Transcribing audio and labeling speakers
The annotation workspace can transcribe the audio track of any video
and, optionally, attach a speaker label to every transcript segment.
This is the standalone path used by the Transcribe Audio toolbar
button on AnnotationWorkspace, distinct from the audio path the
summary pipeline drives internally (covered in
Guide > Audio transcription).
What runs end to end
- The user clicks
Transcribe Audioon the workspace toolbar. - The frontend calls
POST /api/videos/:videoId/transcribeon the backend with the requested language and diarization options. - The backend resolves the video path, then calls the model service:
POST /api/transcribefor the transcript itself (default loader:faster-whisper).POST /api/diarizefor speaker turns, only whenenableDiarization=true(default loader:pyannote 3.1).

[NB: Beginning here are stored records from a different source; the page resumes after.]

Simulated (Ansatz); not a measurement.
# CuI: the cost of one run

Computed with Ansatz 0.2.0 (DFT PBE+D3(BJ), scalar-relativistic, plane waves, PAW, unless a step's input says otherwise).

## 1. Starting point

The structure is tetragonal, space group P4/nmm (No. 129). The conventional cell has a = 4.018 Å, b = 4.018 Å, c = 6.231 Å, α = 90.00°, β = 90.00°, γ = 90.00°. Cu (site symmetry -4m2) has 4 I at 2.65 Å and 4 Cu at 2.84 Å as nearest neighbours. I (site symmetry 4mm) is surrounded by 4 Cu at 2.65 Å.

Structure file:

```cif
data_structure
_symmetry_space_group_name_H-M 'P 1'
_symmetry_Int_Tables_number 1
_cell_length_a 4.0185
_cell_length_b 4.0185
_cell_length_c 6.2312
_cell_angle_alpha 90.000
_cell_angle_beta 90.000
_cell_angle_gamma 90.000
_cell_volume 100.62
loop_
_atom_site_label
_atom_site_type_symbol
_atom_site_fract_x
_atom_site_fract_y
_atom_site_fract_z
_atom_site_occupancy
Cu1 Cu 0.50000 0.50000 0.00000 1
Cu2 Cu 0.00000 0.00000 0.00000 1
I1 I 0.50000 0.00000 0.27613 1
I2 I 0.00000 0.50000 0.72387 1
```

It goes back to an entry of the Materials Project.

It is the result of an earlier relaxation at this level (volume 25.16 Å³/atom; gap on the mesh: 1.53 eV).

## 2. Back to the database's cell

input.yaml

- The backend merges the two segment streams by per-second overlap, so every transcript segment carries the speaker who was talking the longest during it.
- The
TranscriptPanelUI renders one row per segment with a color-coded speaker chip, a click-to-seek timestamp, and an active-segment highlight that follows playback.
Diarization failures are non-fatal. If the diarizer errors out, the backend logs the failure and returns the plain transcript so the user still sees something useful.
Request shape
POST /api/videos/:videoId/transcribe
Content-Type: application/json
{
"language": "en", // optional ISO-639-1 code; omit to auto-detect
"enableDiarization": true, // optional, default false
"numSpeakers": null, // optional exact count
"minSpeakers": null, // optional lower bound
"maxSpeakers": null // optional upper bound
}
numSpeakers / minSpeakers / maxSpeakers are accepted for forward
compatibility. The current pyannote adapter binds these at loader-config
time and ignores per-request overrides; the model service logs a
warning when they are supplied.
Response shape
{
"text": "full concatenated transcript",
"segments": [
{
"start": 0.0,
"end": 2.4,
"text": "Welcome to the broadcast.",
"confidence": 0.93,
"speaker": "SPEAKER_00"
}
],
"language": "en",
"duration": 14.3,
"processingTime": 1.42,
"modelUsed": "Systran/faster-whisper-tiny",
"speakers": ["SPEAKER_00", "SPEAKER_01"],
"diarizationModelUsed": "pyannote/speaker-diarization-3.1",
"diarizationProcessingTime": 2.18
}
speakers, diarizationModelUsed, and diarizationProcessingTime
are present only when diarization actually ran. segments[].speaker
is null when no diarize turn overlaps that segment (typically
silence).
Model selection
The audio loaders are configured under the
audio_transcription and speaker_diarization task slots in
model-service/config/models.yaml (GPU build) and
model-service/config/models-cpu.yaml (CPU build). The CPU build
selects the faster-whisper-tiny-cpu loader option (model_id
Systran/faster-whisper-tiny) for transcription so the demo
laptop and the docs-test runners can transcribe a 30-second
clip in roughly two seconds.
The diarization loader is pyannote-3-1 in both builds. Pyannote
requires a Hugging Face account, a one-time acceptance of the model
license on huggingface.co, and an HF_TOKEN environment variable on
the model-service container; see
Reference > Environment variables.
Error responses
400 the model service rejected the request body
404 the video row does not exist
500 transcription failed (model load error, decoding error, etc.)
502 the model service is unreachable
504 the model service exceeded MODEL_SERVICE_TIMEOUTS.transcribe
The MODEL_SERVICE_TIMEOUTS.transcribe ceiling is overridable per
deployment via MODEL_SERVICE_TIMEOUT_TRANSCRIBE_MS; CPU-first-load
diarization on a long clip is the most common case for raising it.
TranscriptPanel UI
The panel renders inside the Audio Transcript dialog
(data-testid="transcript-dialog") opened by the Transcribe
Audio toolbar button in the annotation workspace. Each row is:
- A colored chip for the speaker (
SPEAKER_00,SPEAKER_01, ...). Colors are assigned by first-appearance order so the same clip always paints the same speaker palette across reloads. - A
mm:ssstart timestamp. Clicking it seeks the player. - The segment text. The currently-playing segment highlights as the
player crosses its
start..endwindow.
When diarization is disabled, the chip column collapses and the rows render as plain timestamped transcript lines.